Question 15791
Let the side of the original square of cardboard be x cm.
If you now cut out 3 cm squares from each corner, the remaining side of the cardboard square is now (x - 2*3) = (x - 6) cm and this is the size of one side the bottom of the finished box.
The dimensions of the finished box is then, (x - 6)cm by (x - 6)cm by 3cm high.

The volume of the finished box is given as 60 cm^3.  So now we can set up the equation to solve for x, the length of the side of the original square from which the box is made. We'll use the formula for the volume of a rectangular prism (AKA box):  V = Bh where B is the area of the base and h is the height of the box.
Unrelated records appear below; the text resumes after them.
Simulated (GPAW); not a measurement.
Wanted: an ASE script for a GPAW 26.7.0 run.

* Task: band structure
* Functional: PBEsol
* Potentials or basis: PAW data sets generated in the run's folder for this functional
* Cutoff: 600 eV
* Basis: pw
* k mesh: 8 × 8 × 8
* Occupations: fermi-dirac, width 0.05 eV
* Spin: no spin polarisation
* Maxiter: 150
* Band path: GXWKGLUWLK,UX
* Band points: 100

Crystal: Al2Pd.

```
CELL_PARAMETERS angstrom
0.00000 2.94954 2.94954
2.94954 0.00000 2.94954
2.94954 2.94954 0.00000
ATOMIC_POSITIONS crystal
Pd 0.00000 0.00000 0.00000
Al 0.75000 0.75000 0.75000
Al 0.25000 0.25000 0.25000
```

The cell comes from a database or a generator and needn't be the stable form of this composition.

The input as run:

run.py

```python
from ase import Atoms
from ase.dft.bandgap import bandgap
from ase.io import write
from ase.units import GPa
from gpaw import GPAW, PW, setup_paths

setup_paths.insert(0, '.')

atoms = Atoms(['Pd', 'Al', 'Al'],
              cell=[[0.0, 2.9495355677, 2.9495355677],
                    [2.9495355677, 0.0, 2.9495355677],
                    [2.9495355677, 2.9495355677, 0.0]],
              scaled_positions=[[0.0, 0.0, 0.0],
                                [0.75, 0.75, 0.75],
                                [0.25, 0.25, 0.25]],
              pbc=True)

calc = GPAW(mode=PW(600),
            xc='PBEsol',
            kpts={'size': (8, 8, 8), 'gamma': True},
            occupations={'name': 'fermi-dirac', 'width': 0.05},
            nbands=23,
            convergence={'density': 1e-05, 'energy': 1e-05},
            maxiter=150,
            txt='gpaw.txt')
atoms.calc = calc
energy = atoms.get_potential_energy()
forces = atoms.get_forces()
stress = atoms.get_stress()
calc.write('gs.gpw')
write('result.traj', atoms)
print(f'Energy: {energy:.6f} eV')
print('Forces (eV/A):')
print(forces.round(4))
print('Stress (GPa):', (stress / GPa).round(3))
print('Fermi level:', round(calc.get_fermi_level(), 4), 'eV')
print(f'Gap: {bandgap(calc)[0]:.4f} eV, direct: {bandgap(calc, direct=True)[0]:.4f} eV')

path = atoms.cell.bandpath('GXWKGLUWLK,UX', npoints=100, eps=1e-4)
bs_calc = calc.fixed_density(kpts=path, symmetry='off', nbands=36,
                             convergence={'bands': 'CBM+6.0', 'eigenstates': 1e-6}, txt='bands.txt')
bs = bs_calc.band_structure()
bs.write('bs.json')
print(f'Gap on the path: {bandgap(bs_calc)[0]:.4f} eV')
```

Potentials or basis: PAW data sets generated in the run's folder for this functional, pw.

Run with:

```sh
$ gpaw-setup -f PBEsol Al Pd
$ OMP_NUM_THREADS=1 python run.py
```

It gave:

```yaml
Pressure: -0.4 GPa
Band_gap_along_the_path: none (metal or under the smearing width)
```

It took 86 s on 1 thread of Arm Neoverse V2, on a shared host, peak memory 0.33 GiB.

{{{(x - 6)(x - 6)(3) = 60}}} Expand the left side.
{{{(x^2 - 12x + 36)(3) = 60}}} Divide both sides by 3.
{{{x^2 - 12x + 36 = 20}}} Subtract 20 from both sides.
{{{x^2 - 12x + 16 = 0}}} Solve this quadratic equation using the quadratic formula: {{{x = (-b+-sqrt(b^2 - 4ac))/2a}}}

{{{x = (-(-12)+-sqrt((-12)^2 - 4(1)(16)))/2(1)}}}
{{{x = (12+-sqrt(144 - 64))/2}}}
{{{x = (12+-sqrt(80))/2}}}
{{{x = 6 + 2sqrt(5)}}} or {{{x = 6 - 2sqrt(5)}}}

Let's look at the first root: {{{x = 6 + 2sqrt(5)}}} = {{{6 + 2(2.24)}}} = 10.47

Now the second root: {{{x = 6 - 2sqrt(5)}}} = {{{6 - 2(2.24)}}} = 1.53

Clearly, the second root can be discarded because if that were the length of the side of the original square, then you could never have cut two 3-cm corners from it.

The first root: x = 10.47cm (Approx) is the length of the side of the original square. 

Check:

{{{(10.47 - 6)^2 * 3 = 59.9427 }}} This is not quite 60 because when we took the square root of 5, we got an approximate value.